Reads whitespace-separated numbers from STDIN, generates a histogram, and continuously re-renders an ASCII histogram in your terminal as it keeps reading data. Consider it a combination of the histify and the drawasciihist tools. You may want to read up on those separately before continuing with this.

Histogram boundaries need to be specified using the --min and --max options. The number of bins defaults to the height of your terminal.

Using --desc=<type> adds an extra column to the output before the histogram content (separated by a tab) that can be any one of: The bin "number", the bin "center", the "left" bin boundary, the "right" bin boundary, or the bin "range" (lower and upper boundary separated by a comma).
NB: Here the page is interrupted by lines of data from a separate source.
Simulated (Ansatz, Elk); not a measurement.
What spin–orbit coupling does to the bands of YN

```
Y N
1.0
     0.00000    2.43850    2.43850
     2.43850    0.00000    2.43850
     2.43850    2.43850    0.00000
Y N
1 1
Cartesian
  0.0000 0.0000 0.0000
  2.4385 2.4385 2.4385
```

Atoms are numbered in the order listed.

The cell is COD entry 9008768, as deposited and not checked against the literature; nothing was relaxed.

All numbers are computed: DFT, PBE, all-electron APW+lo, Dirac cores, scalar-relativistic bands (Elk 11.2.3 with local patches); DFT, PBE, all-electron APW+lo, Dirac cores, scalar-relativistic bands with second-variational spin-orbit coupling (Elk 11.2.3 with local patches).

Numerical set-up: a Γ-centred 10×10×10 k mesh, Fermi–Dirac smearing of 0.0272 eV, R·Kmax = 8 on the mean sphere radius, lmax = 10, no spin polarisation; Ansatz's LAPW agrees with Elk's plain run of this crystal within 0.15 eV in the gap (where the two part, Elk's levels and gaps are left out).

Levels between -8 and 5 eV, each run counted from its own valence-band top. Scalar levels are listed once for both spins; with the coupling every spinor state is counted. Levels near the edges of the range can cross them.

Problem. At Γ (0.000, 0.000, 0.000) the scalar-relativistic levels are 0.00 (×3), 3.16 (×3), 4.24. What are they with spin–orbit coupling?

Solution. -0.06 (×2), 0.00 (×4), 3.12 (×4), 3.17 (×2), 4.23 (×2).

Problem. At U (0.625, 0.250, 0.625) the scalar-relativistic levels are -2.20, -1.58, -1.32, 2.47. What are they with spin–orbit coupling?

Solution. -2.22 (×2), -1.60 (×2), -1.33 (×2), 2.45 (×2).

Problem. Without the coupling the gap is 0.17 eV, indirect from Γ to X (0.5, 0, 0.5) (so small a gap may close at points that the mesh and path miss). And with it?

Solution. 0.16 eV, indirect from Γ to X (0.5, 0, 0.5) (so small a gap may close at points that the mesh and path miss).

The --xw option will cause continuoushist to read alternating X values and weights instead of just X values from STDIN.

The --cumulative option causes continuoushist to display the cumulative histogram of the input.

The output histogram width is determined automatically from your terminal size, if any. Otherwise assumes 80 columns. You can set the width explicitly using --width=ncols. The --sort option sorts the bins by content instead of input order.

If the --numeric-format option is present, then the actual numeric value is included in the histogram using the given printf format. For positive integers, you would use --nf='%u', for signed integers, use --nf='%i' and for fixed precision floats, you can use something like --nf='%.2f'.

You can choose the character to be used for drawing histograms with the --style=[character] option. The characters '-', '=', '~' are special cased to use an arrow-like appearance.

The --timestamp option will case bin descriptions to be passed through localtime() to convert from Unix timestamps to human-readable time strings.

The --log option draws the histogram on a logarithmic scale. The --nostats option supresses output of the header line.